The central team does a scoping call with a managing officer to investigate the issue and there are many problems that can be resolved before arranging a mediation. “We’re able to do a lot of remedy prior to mediation – often all it takes is asking ‘have you thought of getting the parties together in a room?’” he says.
While the Army has received support from external mediation consultancy CMP to build mediators’ skills, keeping the service in-house gives the organisation more freedom over how it handles problematic issues, and saves money.
“If we were a mediation company there’d be a lot of pressure to push people into a mediation so we’d get paid, but having it in-house means we can take the decision not to,” says Colonel Buxton.
Mediation helps commanders to deal with the low-level stuff early and ask for support before it gets to a formal complaint”
An added benefit is that any lessons from mediation sessions can be fed back to other mediators. If the parties involved are not satisfied with how an issue is resolved, they can revert to the central team rather than complaining to the mediator.
Listening and conversation
He believes there has been a culture shift across the Army thanks to the success of the service. Mediators pass on their skills through presentations and officers are becoming more adept at informal resolution because they are witnessing and developing their own skills.

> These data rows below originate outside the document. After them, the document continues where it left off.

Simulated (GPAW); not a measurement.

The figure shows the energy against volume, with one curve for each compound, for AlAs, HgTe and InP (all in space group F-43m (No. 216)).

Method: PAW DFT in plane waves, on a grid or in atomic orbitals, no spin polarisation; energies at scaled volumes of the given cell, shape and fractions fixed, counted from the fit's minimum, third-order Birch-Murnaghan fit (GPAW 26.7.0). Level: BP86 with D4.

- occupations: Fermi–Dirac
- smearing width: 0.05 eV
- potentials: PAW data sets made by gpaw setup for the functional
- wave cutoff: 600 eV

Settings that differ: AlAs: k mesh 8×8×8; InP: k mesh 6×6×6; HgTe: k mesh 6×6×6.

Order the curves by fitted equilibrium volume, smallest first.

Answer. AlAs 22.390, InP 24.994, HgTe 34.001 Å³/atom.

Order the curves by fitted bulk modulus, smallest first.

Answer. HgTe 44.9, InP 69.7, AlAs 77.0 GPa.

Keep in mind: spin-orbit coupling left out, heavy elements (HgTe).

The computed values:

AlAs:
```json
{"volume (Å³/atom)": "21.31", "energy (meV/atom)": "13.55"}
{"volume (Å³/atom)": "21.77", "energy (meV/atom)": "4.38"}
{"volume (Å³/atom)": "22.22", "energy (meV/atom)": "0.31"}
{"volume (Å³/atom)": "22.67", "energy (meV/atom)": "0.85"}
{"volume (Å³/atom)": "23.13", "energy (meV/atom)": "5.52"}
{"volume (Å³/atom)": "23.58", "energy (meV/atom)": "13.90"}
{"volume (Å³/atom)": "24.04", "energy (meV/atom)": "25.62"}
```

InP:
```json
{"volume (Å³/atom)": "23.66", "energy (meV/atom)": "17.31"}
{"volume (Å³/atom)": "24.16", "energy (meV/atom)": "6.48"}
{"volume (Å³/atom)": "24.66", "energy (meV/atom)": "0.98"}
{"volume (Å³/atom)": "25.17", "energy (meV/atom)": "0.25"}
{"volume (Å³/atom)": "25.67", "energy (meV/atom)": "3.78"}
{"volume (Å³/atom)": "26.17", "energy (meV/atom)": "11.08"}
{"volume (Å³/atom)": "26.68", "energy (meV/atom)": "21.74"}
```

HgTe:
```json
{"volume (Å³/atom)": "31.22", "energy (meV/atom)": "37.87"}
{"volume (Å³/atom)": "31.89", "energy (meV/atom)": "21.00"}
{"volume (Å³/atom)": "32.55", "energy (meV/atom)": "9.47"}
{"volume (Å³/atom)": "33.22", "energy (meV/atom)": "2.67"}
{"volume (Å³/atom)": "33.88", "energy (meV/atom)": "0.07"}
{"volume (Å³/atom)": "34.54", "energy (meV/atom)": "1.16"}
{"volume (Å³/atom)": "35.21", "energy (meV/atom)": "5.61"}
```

He adds: “As an Army we want to develop these reflective listening, conversational integrity skills much lower down the chain. We want to teach junior commanders soft skills as well as shooting straight.” Listening skills are crucial, adds Colonel Buxton: a recent case escalated to a formal complaint after an officer on crutches felt unable to speak to his commander about adjustments, because his boss had failed to listen previously.
Looking forward, this is an area the Army will continue to invest in. He concludes: “The Army wants to support its people the best it can. A formal complaint could take six to 12 months to deal with and there’s a huge amount of pressure on both parties, as well as their managers and teams. If we can deal with that in a one-day mediation that has to be a positive thing.”